But the structure was designed for far less traffic than the 130,000 cars and trucks that cross it every day.

It’s now exceeded its lifespan, and decades of increasingly heavy trucks have caused the concrete to weaken.

Hundreds of steel mesh sheets keep crumbling concrete from falling on drivers below.

City officials declared in 2016 that this decrepit cantilever needed to be completely overhauled. It hasn’t happened.

The triple cantilever runs along the edge of Brooklyn Heights, a wealthy and politically connected neighborhood. It stands as a symbol of resistance to Robert Moses, the power broker who rammed highways through communities.

When Mr. Moses tried that approach here in the 1940s, Brooklyn Heights residents pushed back, and Mr. Moses rerouted the Brooklyn-Queens Expressway around them.

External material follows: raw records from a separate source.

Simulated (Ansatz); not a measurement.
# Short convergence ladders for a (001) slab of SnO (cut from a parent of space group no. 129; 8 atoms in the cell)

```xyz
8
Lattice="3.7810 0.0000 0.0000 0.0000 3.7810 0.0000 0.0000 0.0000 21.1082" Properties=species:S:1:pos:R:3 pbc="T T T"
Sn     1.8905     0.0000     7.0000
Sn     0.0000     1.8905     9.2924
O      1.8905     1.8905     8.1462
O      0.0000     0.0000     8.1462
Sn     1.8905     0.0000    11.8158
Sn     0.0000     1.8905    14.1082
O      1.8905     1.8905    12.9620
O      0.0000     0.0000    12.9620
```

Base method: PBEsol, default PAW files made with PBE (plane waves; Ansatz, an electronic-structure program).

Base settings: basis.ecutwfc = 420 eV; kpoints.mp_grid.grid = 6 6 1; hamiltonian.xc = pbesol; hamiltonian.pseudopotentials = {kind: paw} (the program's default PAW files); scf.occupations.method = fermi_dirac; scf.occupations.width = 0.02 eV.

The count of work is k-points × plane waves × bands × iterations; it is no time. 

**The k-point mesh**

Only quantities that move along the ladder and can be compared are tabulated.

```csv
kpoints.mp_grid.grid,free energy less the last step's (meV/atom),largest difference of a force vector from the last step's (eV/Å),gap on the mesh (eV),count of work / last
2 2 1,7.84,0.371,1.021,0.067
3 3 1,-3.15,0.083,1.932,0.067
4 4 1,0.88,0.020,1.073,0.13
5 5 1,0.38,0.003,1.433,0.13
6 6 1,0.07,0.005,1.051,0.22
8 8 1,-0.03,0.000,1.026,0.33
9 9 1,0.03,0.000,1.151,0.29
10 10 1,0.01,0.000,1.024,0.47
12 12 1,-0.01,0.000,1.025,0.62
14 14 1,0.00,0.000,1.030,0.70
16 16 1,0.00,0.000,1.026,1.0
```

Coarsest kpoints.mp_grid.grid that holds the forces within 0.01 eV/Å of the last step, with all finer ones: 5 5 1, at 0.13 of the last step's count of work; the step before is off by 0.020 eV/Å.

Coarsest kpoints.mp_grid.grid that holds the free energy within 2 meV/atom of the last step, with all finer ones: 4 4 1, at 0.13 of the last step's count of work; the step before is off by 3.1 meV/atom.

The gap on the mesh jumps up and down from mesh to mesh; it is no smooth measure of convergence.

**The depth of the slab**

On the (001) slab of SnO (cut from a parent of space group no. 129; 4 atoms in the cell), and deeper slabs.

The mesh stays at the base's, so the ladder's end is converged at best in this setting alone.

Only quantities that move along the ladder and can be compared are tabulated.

At the top sits the Brooklyn Heights Promenade, a cherished landmark with skyline views where generations of New Yorkers have come for their first date.

Below, two levels of traffic jut out like drawers pulled from a dresser. The highway is the main artery between Brooklyn and Queens, and it is part of Interstate 278, the only road that connects New York’s five boroughs.

The cantilever, which opened in 1954, was designed to be used for 50 years. The risks only go up as it continues to deteriorate year after year, even as its life span has been extended with interim measures. While city officials and transportation engineers say imminent collapse is not a threat, other catastrophes could still strike, like concrete falling off and hitting vehicles.

Since 2018, two New York City mayors — Bill de Blasio and Eric Adams — have announced that they would fix this vital artery. But both administrations were unprepared for the ferocious community opposition to their ideas on how to proceed. Both struggled to build any consensus at all as local residents countered with their own ideas. The endless back and forth led to more delays and inertia.

The standoff over the B.Q.E. has become, more broadly, a symbol of the power that local communities wield over critical infrastructure projects around the nation.

Though community opposition is hardly new, it is thriving today as residents have become more nimble and sophisticated at influencing projects, or halting them entirely. They strategize about just who to target with their ads and protests, assemble technical experts and consultants to argue on their behalf, and extend their reach with email blasts, online petitions and social media.

In Los Angeles, a plan to widen the 710 Freeway, one of the nation’s busiest freight corridors, was canceled in 2022 amid community opposition. A major street improvement project in Detroit was paused last summer, in part over the public’s concerns about its design, while state officials took another approach. And a Buffalo project championed by New York Gov. Kathy Hochul to reconnect communities divided by a highway stalled recently after a state court ruled in favor of critics.

This community pushback is often characterized as NIMBYism — the “not in my backyard” impediment to change — but the reality is more nuanced. Many Brooklyn residents say they are not against improving the B.Q.E., and, in fact, are fighting for a better future with less traffic and more space for people.

But now, time is running out for the triple cantilever.

A highway in decay

The cantilever structure anchors a 1.5-mile stretch from Atlantic Avenue to Sands Street that is owned by the city. The rest of the 16-mile highway belongs to the state.

Even before the latest effort, state transportation officials had sought to rehabilitate the cantilever section in 2006. They dropped the project in 2011, citing fiscal concerns and other priorities. That left the problem to the city.

The triple cantilever was increasingly flagged for potential safety hazards, said Bojidar Yanev, a former city transportation official who oversaw inspections from 1989 to 2018. “The structure was unraveling,” he said.

Since at least 1996, the city has fastened metal mesh sheets to the underside of the roadway, particularly below joints, as a stop-gap measure to hold crumbling concrete in place and prevent accidents.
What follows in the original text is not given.